My framework contains two parts: 1). a selection mechanism 2). a predictor. The input data is a sequence but not all items in the sequence are useful. So I just use TopK items in the sequence to predict something.

But I failed to calculate the gradients since using top K indices block gradients flow to the selection model. (second part of the code)

A toy code as following:

seq = torch.randn(10, 15, 8) # batch * seq_length * feature
sel_model = nn.Linear(8, 1) # the selection mechanism
scores = sel_model(seq).squeeze()
# using topK indices bring the autograd problem
val, ind = torch.topk(scores, 3, dim=1, largest=True)
ind_exp = ind.unsqueeze(-1).expand(10, 3, 8)
selected_seq = torch.gather(seq, 1, ind_exp)
feature = selected_seq.mean(-1)
pred_model = nn.Linear(3, 1)
pred = pred_model(feature).squeeze()
loss = pred.sum() # assume there is a loss
loss.backward()
print('sel_model grad：', sel_model.weight.grad) # grad is None
print('select scores grad：', scores.grad) # grad is None
print('pred_model grad：', pred_model.weight.grad)

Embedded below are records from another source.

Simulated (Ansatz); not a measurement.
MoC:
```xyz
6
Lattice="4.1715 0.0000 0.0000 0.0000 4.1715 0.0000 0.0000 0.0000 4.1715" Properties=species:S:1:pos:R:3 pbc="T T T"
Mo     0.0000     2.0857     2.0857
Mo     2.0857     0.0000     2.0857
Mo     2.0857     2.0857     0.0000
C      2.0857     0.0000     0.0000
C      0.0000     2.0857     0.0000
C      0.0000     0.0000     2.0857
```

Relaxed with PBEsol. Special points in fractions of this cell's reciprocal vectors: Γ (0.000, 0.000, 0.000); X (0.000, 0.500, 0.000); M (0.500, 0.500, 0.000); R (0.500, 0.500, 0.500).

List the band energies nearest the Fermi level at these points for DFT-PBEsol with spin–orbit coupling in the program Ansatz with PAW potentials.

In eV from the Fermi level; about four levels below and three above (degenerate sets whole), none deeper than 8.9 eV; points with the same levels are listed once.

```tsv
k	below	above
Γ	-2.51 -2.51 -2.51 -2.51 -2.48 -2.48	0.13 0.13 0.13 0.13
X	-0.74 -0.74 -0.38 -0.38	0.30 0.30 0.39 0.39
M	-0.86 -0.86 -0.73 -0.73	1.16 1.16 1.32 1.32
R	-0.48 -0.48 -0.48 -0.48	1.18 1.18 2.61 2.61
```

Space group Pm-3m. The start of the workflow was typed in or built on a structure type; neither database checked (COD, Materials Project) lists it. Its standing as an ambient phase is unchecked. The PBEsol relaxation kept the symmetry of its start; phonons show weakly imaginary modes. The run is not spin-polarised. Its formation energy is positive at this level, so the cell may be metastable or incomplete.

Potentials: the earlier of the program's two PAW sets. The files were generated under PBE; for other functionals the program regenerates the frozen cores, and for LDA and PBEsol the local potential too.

So how to allow the gradients back to the selection model?

Yeah, well, the core of the problem is that you are not using scores or val in the further calculation. If you then do the calculation based on the input sequence, you cannot expect gradients (which factor through dloss/dval and dloss/dscores = dval/dscores dloss/dval) to flow back. (You need to use scores.retain_grad() to keep intermediate gradients, btw.)

Now, if you consider only the indices as the output of your selection model, you could look towards learning techniques in reinforcement learning for discrete decisions.

However, I’m still wondering what’s the correct way to use top-k values, as top-k will break the chain rule (not sure just in my opinion)? Could you provide some examples?

Below is a modified version of the previous code, using top-k values.

data = torch.randn(10, 15) # batch * features
select_model = nn.Linear(15, 15) # each feature has a score
scores = select_model(data)
# use top-3 features and mask the rest
val, ind = torch.topk(scores, 3, dim=1, largest=True)
masked_scores = torch.zeros_like(scores)
masked_scores.scatter_(1, ind, val)
masked_data = data * masked_scores # mask some sequences
# I can use retain_grad to keep grad, but which one I should use?
# scores.retain_grad()
# masked_scores.retain_grad()
# masked_data.retain_grad()
# do the prediction task using the masked data
pred_model = nn.Linear(15, 1)
pred = pred_model(masked_data).squeeze()
loss = pred.sum() # assume there is a loss
loss.backward()
print('select_model grad：', select_model.weight.grad.size())
print('select scores grad：', scores.grad) # grad is None
print('masked scores grad：', masked_scores.grad) # grad is None
print('pred_model grad：', pred_model.weight.grad.size())

topk will propagate gradients from the grad of output values to the grad of inputs all right (in fact, the backward is a scatter to the indices similar to the ones you have), so the topk part you show should work now.